Posted by: DarkEyedJunc0 | October 10, 2011

Cape May Big Sit weekend

This was a my favorite kind of weekend… a CAPE MAY kind of weekend! 🙂

This weekend brought travels to Cape May for the Big Sit. (My first ever, RF’s first at Cape May.) It truly was an amazing experience. We went down on Saturday, and stopped at Brig on the way, and met up with a great friend, ES (who was one of the original people who got me into birding.) The loop around Brig was okay, our “bird of the trip” was an American Golden Plover and efforts to find the YHBB were not successful. But as always, going to Brig, is like unwrapping Christmas presents as a kid… lots to choose from, and you never know what you are going to get. 😉

Next, it was south-bound on the GSP to where the world begins for me, Exit 0- Cape May, NJ!

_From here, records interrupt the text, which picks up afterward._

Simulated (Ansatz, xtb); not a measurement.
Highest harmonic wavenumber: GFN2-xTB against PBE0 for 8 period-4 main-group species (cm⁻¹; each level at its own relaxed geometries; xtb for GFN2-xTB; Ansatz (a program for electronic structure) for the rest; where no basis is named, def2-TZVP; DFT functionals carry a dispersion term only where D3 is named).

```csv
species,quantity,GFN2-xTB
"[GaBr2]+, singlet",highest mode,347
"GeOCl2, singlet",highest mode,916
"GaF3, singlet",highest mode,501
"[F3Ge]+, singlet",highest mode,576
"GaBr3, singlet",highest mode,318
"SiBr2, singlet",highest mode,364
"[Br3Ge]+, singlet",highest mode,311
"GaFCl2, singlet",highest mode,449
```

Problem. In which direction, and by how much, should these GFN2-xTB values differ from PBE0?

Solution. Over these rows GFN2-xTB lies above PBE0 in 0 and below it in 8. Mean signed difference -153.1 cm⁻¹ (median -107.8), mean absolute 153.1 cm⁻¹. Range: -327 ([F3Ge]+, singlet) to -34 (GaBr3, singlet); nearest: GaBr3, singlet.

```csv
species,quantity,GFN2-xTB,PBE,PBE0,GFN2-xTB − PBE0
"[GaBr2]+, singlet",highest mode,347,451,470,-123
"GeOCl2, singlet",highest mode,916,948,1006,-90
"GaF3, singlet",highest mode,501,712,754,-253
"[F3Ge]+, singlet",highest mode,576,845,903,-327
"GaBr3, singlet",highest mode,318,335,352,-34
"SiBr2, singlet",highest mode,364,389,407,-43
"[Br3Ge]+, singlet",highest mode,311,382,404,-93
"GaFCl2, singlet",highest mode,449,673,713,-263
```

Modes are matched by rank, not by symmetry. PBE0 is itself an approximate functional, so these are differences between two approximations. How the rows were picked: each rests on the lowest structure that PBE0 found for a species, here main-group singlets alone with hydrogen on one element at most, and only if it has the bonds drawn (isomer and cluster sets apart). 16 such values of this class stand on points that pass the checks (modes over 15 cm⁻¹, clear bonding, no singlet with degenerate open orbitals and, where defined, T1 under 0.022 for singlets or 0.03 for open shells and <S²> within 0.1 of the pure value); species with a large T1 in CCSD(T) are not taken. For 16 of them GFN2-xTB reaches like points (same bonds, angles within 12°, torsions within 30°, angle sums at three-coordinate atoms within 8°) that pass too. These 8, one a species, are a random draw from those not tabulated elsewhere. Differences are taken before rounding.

Our first birding stop came late afternoon at the Cape at Higbee Beach. There, we had a few surprises. Some very distant calling Barred Owls and moderate looks at lifer #308 – Gray-cheeked Thrush.  From there, we visited the State Park for a preview of the next day’s Big Sit. Waterfowl was the flavor of the day, along with an amazing sunset.

We retired to our room to prepare for events to come- The Big Sit, which was an amazing experience of a lifetime.

We arrived at about 6:30AM in time for a beautiful sunrise, and joined an already enthusiastic group of Cape May creme of the crop birders at the platform.

How much birding talent can you fit on a platform?

Ironically, it took some time to get the “common birds” like Fish Crow, Cardinal, Carolina Chickadee, etc. There was no shortage of “hawkage” (Sharpies, Coops, Merlin, Peregrine, a Harrier and a Bald Eagle built up excitement each time they appeared.) I even lifed a flyby Cackling Goose (#309) from the sit, which was a treat. And reports came of a continuing Eurasian Wigeon in the other pond, which we took turns checking out.

Majestic Bald Eagle flies right over our heads

This series of photos captured a hungry Merlin who caught “breakfast” a la Meadowlark right in front of our eyes.
Warning: these photos may be upsetting to some.

We remained on the platform until about 8:45 PM (for a total of 14 hours and 15 minutes.) Just before we left, we had calling Oystercatchers from the beach and very distant calling Great Horned Owls. What a way to end the day!

All-in-all, the team effort racked up 117 species (which is considered low-ish by Cape May standards (imagine that!)) And did I mention it was an amazing experience? 😉

And for some Monday morning birding, we took it easy, and stayed around the lighthouse-area for the most part. We birded around CMBO, “the Magic Tree” (where we saw a Cape May warbler (afterall, you can’t go to Cape May and not see a Cape May)) and the Hawk Watch.  We also headed to “The Beanery” where Swamp and Song sparrows and Yellow Rumps were the flavor of the day. (We also got amazing looks at an Orange-crowned warbler.)

Finally, we headed back to the Hawkwatch to say our “goodbyes” and the highlight was Cape May’s first Golden Eagle (lifebird #310) who gave good scope looks when it turned.

The hawk-watching season is off to a great start… here are the totals from Sep 1 – Oct 9:

It is always worth a visit to the Hawkwatch – be sure to stop in if you are in the “neighborhood.”
Cape May I will miss you … but I’ll be back in a few weeks, for sure!